Medea, presented by the Oklahoma City Theatre Company at CitySpace, is a perfect demonstration that no matter how much things change, they stay the same.

The play is a box-office smash from 431 B.C. and one of the most famous Greek myths, written by Euripides. Medea’s plight could be ripped, as they say, from today’s headlines.

Medea betrays her family and leaves her hometown of Colchis, where she was daughter of the king, for Corinth, where she is espoused to Jason (of Argo fame, seeker of the Golden Fleece).

She bears Jason two sons, but he jilts her for the daughter of King Kreon of Corinth. Jason observes that Medea becomes “raw with jealousy,” but this isn’t the common jealousy where one fantasizes about one’s ex-spouse “accidentally” getting run over by a chariot in a parking lot.

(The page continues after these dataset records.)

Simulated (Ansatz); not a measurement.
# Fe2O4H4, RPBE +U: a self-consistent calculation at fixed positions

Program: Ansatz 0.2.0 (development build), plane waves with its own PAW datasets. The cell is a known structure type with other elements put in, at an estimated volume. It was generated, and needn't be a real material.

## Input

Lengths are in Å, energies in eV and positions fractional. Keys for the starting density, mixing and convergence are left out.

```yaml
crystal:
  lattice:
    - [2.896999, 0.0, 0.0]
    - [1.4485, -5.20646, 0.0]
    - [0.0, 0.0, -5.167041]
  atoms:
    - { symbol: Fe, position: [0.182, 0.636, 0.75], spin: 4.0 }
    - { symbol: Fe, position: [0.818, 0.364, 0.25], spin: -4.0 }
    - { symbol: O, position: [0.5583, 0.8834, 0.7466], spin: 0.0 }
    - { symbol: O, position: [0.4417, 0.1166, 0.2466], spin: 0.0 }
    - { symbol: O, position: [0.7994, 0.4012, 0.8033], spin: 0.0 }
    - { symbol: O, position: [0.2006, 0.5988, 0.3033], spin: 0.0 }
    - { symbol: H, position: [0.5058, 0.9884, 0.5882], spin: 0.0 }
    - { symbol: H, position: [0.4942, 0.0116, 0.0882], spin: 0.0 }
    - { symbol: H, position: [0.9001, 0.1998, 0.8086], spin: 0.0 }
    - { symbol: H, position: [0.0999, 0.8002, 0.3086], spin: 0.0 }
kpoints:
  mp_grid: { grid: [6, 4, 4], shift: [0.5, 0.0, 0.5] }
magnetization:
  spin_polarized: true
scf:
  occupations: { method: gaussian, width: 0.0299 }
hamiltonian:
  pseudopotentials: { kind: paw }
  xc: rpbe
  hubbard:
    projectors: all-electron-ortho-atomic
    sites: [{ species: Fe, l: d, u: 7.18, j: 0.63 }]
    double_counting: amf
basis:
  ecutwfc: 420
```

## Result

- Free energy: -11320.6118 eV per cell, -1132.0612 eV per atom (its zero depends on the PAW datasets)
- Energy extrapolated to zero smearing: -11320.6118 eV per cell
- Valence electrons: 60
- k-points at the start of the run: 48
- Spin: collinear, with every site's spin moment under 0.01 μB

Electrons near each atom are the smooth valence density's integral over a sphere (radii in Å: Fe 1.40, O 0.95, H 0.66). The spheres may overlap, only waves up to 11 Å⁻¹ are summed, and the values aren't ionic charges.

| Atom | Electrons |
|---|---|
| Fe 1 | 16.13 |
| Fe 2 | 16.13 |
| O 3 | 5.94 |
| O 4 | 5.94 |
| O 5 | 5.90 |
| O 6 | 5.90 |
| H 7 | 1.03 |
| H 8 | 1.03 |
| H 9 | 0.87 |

No, this is the festering jealousy that results in extreme despair and eventual destruction. Early in the play, we hear Medea wailing offstage. Before long, she enters and seeks seething revenge against Jason. When she invokes Hecate — the Greek goddess of the underworld and witchcraft, whose name appears frequently in Shakespeare — to help carry out her revenge, you know she means business of the most dire sort.

But first, she must charm Jason one more time to dupe him into her scheme of retribution.

When she does, he says matter-of-factly, “It’s natural for a woman to be upset.” A lot of the dialog has to do with how hard a woman must work to get and keep a man and how women aren’t much better off than slaves, which they weren’t in ancient Greek society.

Fabrice Conte directs the play, and he has staged a thoughtful, if humorless, production. Ancient Greek plays were more religious ceremonies than entertainment, and Conte’s blocking, use of the chorus, costumes and the actors’ painted faces are highly ritualistic.

J. Christine Lanning does fine as Medea. It’s a draining role. Lanning sustains her performance for the play’s intermission-free 95 minutes. Scott Hynes plays Jason as patronizing and devastated, all accurate emotionally. The chorus of Jennifer Casteel-Heideman, Krissy Jones and Rachel Morgan gamely carries much of the load.

Area theatrical artistic directors should take a look at ancient Greek drama as a source for revival and reconsideration (but no more productions of Lysistrata, please).